Published:Wednesday | August 9, 2017 | 12:00 AMSteven Jackson

Deep Blue Cable, a North American-led company formed in St Lucia, plans to develop and operate a fibre-optic cable network which will initially land in 12 countries, including Jamaica.

Deep Blue Cable will start surveying the Caribbean for the most feasible route later this month. Then, the operators aim to start installation in September 2018. It plans to start selling services in December 2019, according to details on its website.

It aims to break the fibre optic stranglehold held predominantly by the two leading telecoms in the region, Digicel Group and Cable & Wireless Communications.

Deep Blue will partner with TE SubCom to build the fibre-optic ring. TE SubCom, is a subsidiary of TE Connectivity, a US$12 billion global technology company listed on the New York Stock Exchange with 75,000 workers spanning 150 countries.

The cost of developing the cable network is unknown, as Deep Blue executives did not respond to Financial Gleaner queries up to press time.
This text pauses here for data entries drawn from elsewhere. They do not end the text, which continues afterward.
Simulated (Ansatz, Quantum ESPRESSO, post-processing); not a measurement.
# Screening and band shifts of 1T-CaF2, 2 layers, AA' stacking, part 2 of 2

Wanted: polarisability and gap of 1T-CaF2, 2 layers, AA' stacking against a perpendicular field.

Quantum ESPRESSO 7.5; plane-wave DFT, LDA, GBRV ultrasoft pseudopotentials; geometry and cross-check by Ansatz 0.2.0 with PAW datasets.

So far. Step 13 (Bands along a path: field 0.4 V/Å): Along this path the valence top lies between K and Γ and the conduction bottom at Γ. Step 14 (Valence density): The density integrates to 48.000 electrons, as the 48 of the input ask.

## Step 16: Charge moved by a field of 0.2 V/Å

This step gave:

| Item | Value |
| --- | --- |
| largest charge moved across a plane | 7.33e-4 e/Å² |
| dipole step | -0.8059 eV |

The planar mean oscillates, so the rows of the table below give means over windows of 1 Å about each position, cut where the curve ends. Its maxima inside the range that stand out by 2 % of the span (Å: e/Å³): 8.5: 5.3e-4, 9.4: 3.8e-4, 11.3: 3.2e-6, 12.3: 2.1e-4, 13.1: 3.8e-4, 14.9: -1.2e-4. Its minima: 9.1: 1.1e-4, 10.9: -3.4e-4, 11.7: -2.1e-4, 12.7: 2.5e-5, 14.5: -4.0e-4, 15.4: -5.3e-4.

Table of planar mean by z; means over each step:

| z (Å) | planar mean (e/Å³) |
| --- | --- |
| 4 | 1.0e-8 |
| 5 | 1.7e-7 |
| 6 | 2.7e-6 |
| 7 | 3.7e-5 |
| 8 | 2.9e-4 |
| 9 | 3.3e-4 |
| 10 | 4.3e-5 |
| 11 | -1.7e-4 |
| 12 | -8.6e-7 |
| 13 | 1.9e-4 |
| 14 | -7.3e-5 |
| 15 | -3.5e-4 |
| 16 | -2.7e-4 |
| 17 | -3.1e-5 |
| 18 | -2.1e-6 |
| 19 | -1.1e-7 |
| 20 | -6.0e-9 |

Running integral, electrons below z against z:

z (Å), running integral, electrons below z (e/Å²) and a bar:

The development cost could, however, be around US$100 million, based on previous build-out budgets. For instance, in 2012, Digicel Group reportedly spent US$16 million to run a 200-kilometre sub-sea fibre cable from Haiti to connect to an existing one running to the Caribbean. Deep Blue Cable plans on making its cable network six times that length.

Neither Digicel nor CWC responded to requests for comment on the Deep Blue development. In the past, rival players in the market have known to buy capacity on each other's cable when they are close to capacity.

The second phase of Deep Blue's development will grow the number of countries within its loop to 28 across the Caribbean and Americas. Additionally, it plans to land the cable in select countries more than once, taking the number of landings to 40. For instance, it plans to land in Jamaica in five areas two in proximity to Kingston, two in proximity to Ocho Rios, and one landing in Montego Bay.

The main markets it wants to penetrate include Puerto Rico, which it calls a US$3-billion telecoms market opportunity, Dominican Republic at US$1.9 billion, Haiti at US$700 million, Trinidad at US$650 million, Jamaica at US$600 million, Cayman Islands at US$150 million and Turks & Caicos at US$50 million.

The cable will initially span roughly 12,000km in the 12 markets, including the Cayman Islands, CuraÁao, the Dominican Republic, Haiti, Jamaica, Puerto Rico, Trinidad and Tobago, Turks & Caicos Islands and Florida, USA. The technology deployed will include cable that has eight fibre pairs with an initial capacity of 6 terabytes per second. Tbps, and ultimate capacity of some 20Tbps per fibre pair.

The Deep Blue network will compete by offering consumers higher capacity, lower unit costs and lower latency, the company said.

"Deep Blue Cable has great confidence in TE SubCom and its ability to build a state-of-the-art sub-sea cable system that will provide long overdue advanced connectivity across the Caribbean islands and to the Americas," said Stephen Scott, CEO of Deep Blue Cable in a press release.

TE SubCom's vice president of sales, Mike Rieger, was quoted as saying the region has not seen any significant fibre-optic deployment in recent years and that the Deep Blue submarine cable " will satisfy not only the current spike in demand for connectivity in developing Caribbean countries, but also future requirements driven by projected growth."

CWC's sub-sea fibre optic cable network spans more than 48,000 km with an additional 38,000 km of terrestrial fibre, according to its website. Of that amount it would have acquired roughly 18,000 km sub-sea cable and 21,000 km terrestrial fibre when it bought Flow. Digicel Group holds over 3,000 km of sub-sea cable in the region, which it either acquired or built, according to its website and reports.